Finally, Jobs posted a statement on the Apple site last week. He acknowledged he had a "hormone imbalance" that caused him to lose weight throughout 2008. He says it's being treated, and that he expects to regain his lost weight by spring.
That contrasts with Apple's earlier statement, on Dec. 16, announcing that this year would be Apple's last Macworld, and Jobs would not deliver his traditional keynote. At the time, Apple cited only business reasons for the withdrawal, saying trade shows have become a "very minor part of how Apple reaches its customers."
The statement didn't mention Jobs' health. As a matter of fact, it didn't mention Jobs at all -- it just said that Philip Schiller, Apple senior VP of worldwide product marketing, will deliver the keynote, a job which has been Jobs' for a decade.
Is Jobs' health anyone's business? Jupiter Research analyst Michael Gartenberg, and other Apple defenders, say no, it's a private matter. I disagree. Jobs' health is relevant as long as he has chosen to make himself a public figure. He is the face and spokesman for Apple, credited with its current success, and the company has no visible plan for succession. Investors identify Apple's success with Jobs, and they're afraid every time they think Jobs might become incapable of running the company. We see those fears when Apple's stock drops every time Jobs sneezes or stubs a toe.

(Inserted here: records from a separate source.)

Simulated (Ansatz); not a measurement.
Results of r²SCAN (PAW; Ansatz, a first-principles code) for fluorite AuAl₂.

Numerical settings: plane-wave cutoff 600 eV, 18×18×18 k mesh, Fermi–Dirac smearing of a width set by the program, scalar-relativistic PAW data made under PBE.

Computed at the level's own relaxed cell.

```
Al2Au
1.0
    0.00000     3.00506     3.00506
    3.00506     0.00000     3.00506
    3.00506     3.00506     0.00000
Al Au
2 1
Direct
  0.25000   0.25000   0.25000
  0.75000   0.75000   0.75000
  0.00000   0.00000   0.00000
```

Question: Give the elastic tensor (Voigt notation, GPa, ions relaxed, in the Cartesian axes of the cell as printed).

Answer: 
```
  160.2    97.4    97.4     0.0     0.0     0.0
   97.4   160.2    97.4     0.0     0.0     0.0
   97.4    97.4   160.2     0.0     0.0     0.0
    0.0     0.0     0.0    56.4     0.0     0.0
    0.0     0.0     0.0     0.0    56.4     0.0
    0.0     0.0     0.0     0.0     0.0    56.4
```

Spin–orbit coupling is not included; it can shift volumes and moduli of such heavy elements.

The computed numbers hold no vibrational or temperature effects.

If you are the CEO of a publicly traded company, anything that might affect your abilities to perform your duties is a matter of public record. That most emphatically includes your health. Don't like those rules? Retire. Take the company private.
And Jobs isn't just any CEO of any public company. Jobs has chosen to make himself the public face of Apple. He has worked to build a mystique around Apple, and focused that mystique on himself as its charismatic leader. If Jobs wants to take a piece of his privacy back, the company needs to be more communicative, and put other people in front of the cameras and microphone more frequently. (Indeed, this may be one of the motivations for Schiller taking over the Macworld keynote.) Until then, Jobs' health is going to continue to be a matter of public concern.